Canada is a nation of shared values. The awkward part of being Canadian is that those values are best defined not by what we do but what we don’t do.
If we have a religion, we don’t push it in other people’s faces. We don’t say nasty things about other races. We don’t fight wars; we try to talk other people into not having them. We don’t panic over snow.
Whoops, stop right there. Toronto repeatedly panicked over its recent heavy snow. “Why us? Why now?” was how Rick Mercer would describe the plaintive reaction to snow in February. But instead of throwing snowballs at a city hall that can’t organize itself to do the basics like plowing streets, Torontonians pouted and refused to shovel their sidewalks. It was a rotten month to be elderly or a parent wheeling a stroller. How un-Canadian.
Being un-Canadian
Panicking over snowfall is just the frothiest part of a growing Canadian tendency to let ourselves be un-Canadian out of sheer lack of vigilance.

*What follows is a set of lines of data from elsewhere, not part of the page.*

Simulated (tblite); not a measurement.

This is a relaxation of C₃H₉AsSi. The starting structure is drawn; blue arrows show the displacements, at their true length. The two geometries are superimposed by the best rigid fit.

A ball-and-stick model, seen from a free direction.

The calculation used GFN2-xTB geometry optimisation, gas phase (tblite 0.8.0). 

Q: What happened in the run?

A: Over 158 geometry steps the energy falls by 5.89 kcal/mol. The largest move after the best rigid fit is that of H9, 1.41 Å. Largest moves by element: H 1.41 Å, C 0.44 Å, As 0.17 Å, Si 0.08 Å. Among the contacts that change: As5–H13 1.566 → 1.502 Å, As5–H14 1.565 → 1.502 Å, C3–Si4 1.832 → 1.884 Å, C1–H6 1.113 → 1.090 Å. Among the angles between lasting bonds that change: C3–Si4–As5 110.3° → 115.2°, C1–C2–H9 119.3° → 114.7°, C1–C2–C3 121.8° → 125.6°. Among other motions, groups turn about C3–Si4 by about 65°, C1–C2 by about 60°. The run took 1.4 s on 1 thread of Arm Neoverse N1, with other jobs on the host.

We are slogging away at a pointless and costly war in Afghanistan to support Hamid Karzai’s government, which recently sentenced a young journalist to death for downloading an article on women’s rights. The Independent, which led the fight to save Sayed Pervez Kambaksh, reported that the article poked fun at Islam for permitting men to have four spouses, while giving women no such right. Tens of thousands of people worldwide, including me, signed a petition for the young man’s life but Karzai sounded bored as he told Westerners not to fret.
Remember, this wasn’t the Taliban that passed the death sentence, it was the pathetic propped-up Karzai government that Canadian soldiers are dying to defend, and that we’re throwing precious money at as a recession approaches. It’s odd. You’d think the Afghan government might want to back down but I suspect they despise Westerners who speak up for women’s rights. Afghan men with temporary power sit amid their rubble and snigger at us.
Of course those racist anti-Muslim cartoons were published in Canada, not just Denmark, so fair’s fair. In the old days, we didn’t let that Alberta teacher James Keegstra get away with anti-Semitic hate speech, but times have changed.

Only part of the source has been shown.